Snowball Earth
The Earth was covered in ice at least twice, as shown in this artist's impression, but acid rain kicked it out of the Marinoan period of glaciation, scientists say. Neethis / Wikimedia Commons

An era of acid rain showering the whole world may have been all it took to push Earth from a giant snowball-like state towards the environment we know today.

Intense chemical weathering is the likely cause of the end of a period known as the Marinoan glaciation, which happened form 650 to 635 million years ago, according to a paper published in the journal PNAS. This was a time when all of the Earth's land and seas were frozen over, known as snowball Earth, with glaciers as thick as 2km.

So what kicked Earth out of its snowball phase?

It has been thought that a build-up of carbon dioxide and other greenhouse gases from volcanic activity drove the period of melting. High levels of carbon dioxide in the atmosphere led to very acidic rain. This would have washed over the continents in storms and left chemical signatures in the surface rocks.

This intense weathering led to the development of cap carbonates – characteristic layers of rock that form when calcium carbonate – chalk – falls out of solution in water. Chemical analysis of some of these rocks in southern China act as direct evidence for the intense chemical weathering that could have brought an end to the ice age, say the researchers based at Peking University in Beijing, China.
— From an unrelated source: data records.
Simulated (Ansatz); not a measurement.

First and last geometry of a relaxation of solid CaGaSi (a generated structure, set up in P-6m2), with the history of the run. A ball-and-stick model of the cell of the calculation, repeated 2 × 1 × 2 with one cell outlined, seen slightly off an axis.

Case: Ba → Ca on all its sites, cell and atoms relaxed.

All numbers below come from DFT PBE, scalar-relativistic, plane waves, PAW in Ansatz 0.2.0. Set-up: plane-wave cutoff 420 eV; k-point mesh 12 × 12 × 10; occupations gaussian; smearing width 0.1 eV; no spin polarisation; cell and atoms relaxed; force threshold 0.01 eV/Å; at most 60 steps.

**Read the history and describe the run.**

Presence of an isotope of magnesium isotopes in rocks in southern China is a tell-tale sign of the intense period of acid rain. It's thought that the deluge lasted for hundreds of thousands of years towards the end of the Marinoan period. The peak of the deluge occurred before cap carbonate deposits began to be laid down, the researchers say.

These environmental changes were enough to push snowball Earth out of its chilly equilibrium and begin to warm.

This, in turn, could have led to a period of intense diversity of life known as the Cambrian explosion, as the seas became warmer and more hospitable to life.